It is important that socialists draw the lessons from these events, to develop a firm position in the interests of the working class. Our main task is to build the maximum unity of the working class of different nationalities in common struggle. Self-determination is a key right for all nations. Some try and restrict the importance by supporting just “cultural self-determination” — the right to use own language, develop cultural institutions and so on. As Marxists, of course, we support these rights not just in words, but we fight for the resources to realize them. But these rights are meaningless unless we fully support the political rights of nations, in Lenin’s words “to self-determination up to and including secession”.
When Lenin formulated this demand, he had in mind the need to establish national states with their own language, demarcated borders and ruling institutions as part of the process of the bourgeois-democratic revolution. The demand gained even more importance in the epoch of imperialism, when the dominant powers restricted the development of new independent states. The actions of Lenin and the Bolsheviks of granting self-determination to a series of republics played a large role in winning support for the new government, Stalin’s refusal to accept this and his brutal treatment of the deported nations did much to discredit the Soviet system. It is not surprising that as discontent with the rule of the Stalinist bureaucracy grew in the 1980’s, much of it was directed along national lines, with calls initially for greater autonomy and then for secession from the USSR.
As Marxists, we argued as national tensions exploded during the 1980s and early 1990s, that the republics making up the USSR should have the right to self-determination. By doing so, we continued not just the revolutionary traditions of the Bolshevik revolution and later, Trotsky and the Left opposition who argued in the late 1930s that Ukraine should be allowed to become a separate independent, socialist Ukraine. But as importantly, if we had not done this, we would have cut ourselves off from the mass of workers and youth in these countries who were fighting for independence.
That did not mean that we then ignored the rights of the national minorities within the new, independent countries. We argued against any attempt to restrict language rights, for example in the Baltic states where, after 1991, the Russian minority faced major discrimination. We argued that regions such as Transdniestra should have the right to autonomy within Moldova, or to be independent if it so wished.
We warned however, that as the process of capitalist restoration was gathering pace, unless the working class took control of the new independent countries, they would not gain the economic or political gains nor would they even gain the genuine independence they were striving for. Indeed, as the Soviet Union collapsed, fifteen new, capitalist countries emerged, nominally independent but finding themselves at the centre of the struggle between imperialist nations, including the new capitalist Russia for the right to control and exploit them. Several of the new states are authoritarian. Most are still suffering from high levels of poverty and social problems.

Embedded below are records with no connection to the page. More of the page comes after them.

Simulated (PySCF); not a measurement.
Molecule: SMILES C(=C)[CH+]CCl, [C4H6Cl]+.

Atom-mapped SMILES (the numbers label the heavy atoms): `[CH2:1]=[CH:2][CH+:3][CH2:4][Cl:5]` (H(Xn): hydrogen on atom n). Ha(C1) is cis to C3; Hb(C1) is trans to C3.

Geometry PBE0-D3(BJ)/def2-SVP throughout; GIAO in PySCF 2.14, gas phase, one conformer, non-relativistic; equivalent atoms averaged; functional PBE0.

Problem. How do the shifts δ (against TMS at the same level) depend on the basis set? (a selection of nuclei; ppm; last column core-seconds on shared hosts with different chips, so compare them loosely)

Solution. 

For smaller, poor nations or regions caught in the millstone between imperialist interests, genuine independence or even autonomy with capitalism is not possible. Even the powerful “independent” Russia, as a capitalist state is incapable of either providing a decent living standards for all its citizens or any real democratic rights, and it is turn restricts the rights of the nationalities within Russia. Nor by seeking support from one or other of the powers for protection is there a way out. Whatever path is chosen, capitalist business will exploit the natural resources and low wages to increase their profits, whilst the poor remain with low incomes. A first step to ensuring independence is to ensure that all the region’s natural resources are nationalized.
In supporting the right to self-determination, it does not mean that we automatically call for separation in every case and under all conditions. The main criteria in deciding is the mood of the working class itself. If, as socialists we speak in support of the separation of one nation from another, we do so not in order to further the interests of any national bourgeois group, but in order to build the solidarity and unity of workers of all nationalities.
The language question
This is even more so in many of the regions of the former USSR, where in a relatively small area there are several nationalities or ethnic groups living together. The recognition of equal rights for nationalities and languages is in the interests of proletarian solidarity.
It is necessary to remove the slightest lack of confidence between national groups, any alienation, suspicion or hostility. And full equal rights means the refusal of any privileges for any particular language. The attempts to introduce a single state language in the Baltic states, as well as Moldova, Ukraine and now Russia leads immediately to a growth in distrust.
On the contrary, we believe that all cultures and languages have the right to exist and should be included in the state financed education in all regions. After all, the possibility to study one’s own national language, to use it is a fundamental part of the right of nations to self-determination.
Right to self-determination
In calling for and defending the right of nations to self-determination, we reject any forcible links, Marxists oppose the granting of privileges of any one nation above another. Violent, feudal or military methods should be replaced by voluntary unions. In line with this, we fully support the right of nations to self-determination. Ordinary working people, 99% of the population can only gain from this.
Neither separation nor unification on their own can serve either as an aim or a solution to all problems. But self-determination allows for the national and cultural progress, is a means for ensuring genuine social liberation, the maximum material and creative development of the individual and of society as a whole. But this will not be possible, if the wealth of the new society remains in private hands, if capitalism continues to exploit the natural resources and workforce of any new country. It is therefore necessary to struggle for all natural, human and other resources to be placed at the service of the whole of society. That is there should be social ownership and a democratically planned economy, a genuinely free and equal, socialist society.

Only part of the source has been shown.